The CWI code

The CWI code was written by Verwer and his research group at CWI (see [16], for example). The moving mesh system is solved by DASSL in time. The moving mesh technique in the CWI code is due to Dorfi and Drury [4]. The spatial discretization is done by a second order nonlinear Galerkin-based method, which is reported extensively in Skeel and Berzins [14].

The CWI code was designed to solve time-dependent PDEs in one space dimension, having the general form

$$\displaystyle\sum_{k=1}^{\mbox{NPDE}}C_{j,k}(x,t,u,u_x)\frac{... ...\frac {\partial}{\partial x}(x^mR_j(x,t,u,u_x))-Q_j(x,t,u,u_x)$$ (1)

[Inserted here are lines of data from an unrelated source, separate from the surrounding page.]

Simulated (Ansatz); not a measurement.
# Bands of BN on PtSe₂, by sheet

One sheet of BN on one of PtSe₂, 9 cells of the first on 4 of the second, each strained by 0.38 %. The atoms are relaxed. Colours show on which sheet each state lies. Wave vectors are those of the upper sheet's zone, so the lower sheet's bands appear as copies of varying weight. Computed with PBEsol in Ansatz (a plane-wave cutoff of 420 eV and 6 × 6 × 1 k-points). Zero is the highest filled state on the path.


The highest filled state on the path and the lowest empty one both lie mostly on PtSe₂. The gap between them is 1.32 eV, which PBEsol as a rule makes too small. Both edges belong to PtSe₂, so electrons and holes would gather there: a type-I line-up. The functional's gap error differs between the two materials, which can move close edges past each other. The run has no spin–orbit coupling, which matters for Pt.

for j=1,...,NPDE and $x\in [x_L, x_R], t>t_0$ and $m\in {0,1,2}$, where NPDEdenotes the number of PDEs, u is the solution vector and R_j and Q_j can be thought of, in special cases, as flux and source terms, respectively. The user specifies boundary conditions in the form

$$\beta_j(x,t)R_j(x,t,u,u_x) = \gamma_j(x,t,u,u_x)$$

at x=x_L and x=x_R for j=1,...,NPDE. The initial conditions are given by

$$u(x,t_0) = u^0(x), \qquad x\in [x_L, x_R].$$

The $u_x\dot x$ term in the moving mesh system is approximated in space by central discretization

$$\frac {u_{i+1}-u_{i-1}}{x_{i+1}-x_{i-1}} \dot x_i.$$

The monitor function is defined by the arclength and discretized by

$$M_i = \sqrt{\alpha + \mbox{NPDE}^{-1}\displaystyle \sum_{j=1}^{\mbox{NPDE}}(u_{i+1}^j-u_i^j)^2/(\Delta X_i)^2}.$$

The CWI code is very easy to use. The user is required to provide three routines, which define the initial conditions, boundary conditions and problem definitions respectively, by supplying the coefficient vector $\beta_j, \gamma_j, C_{j,k}, Q_j, R_j$ and the initial value u₀(x) for all of the points. The code will do the rest automatically. This code is very convenient for a new user or a new problem. However, for an experienced user, it is very hard to incorporate an existing code for non-moving grid to this package. For problems that cannot be written into general form (1), this package cannot be used. The user has no options for choosing a different monitor function or spatial discretization. The user also has little control over the adaptivity.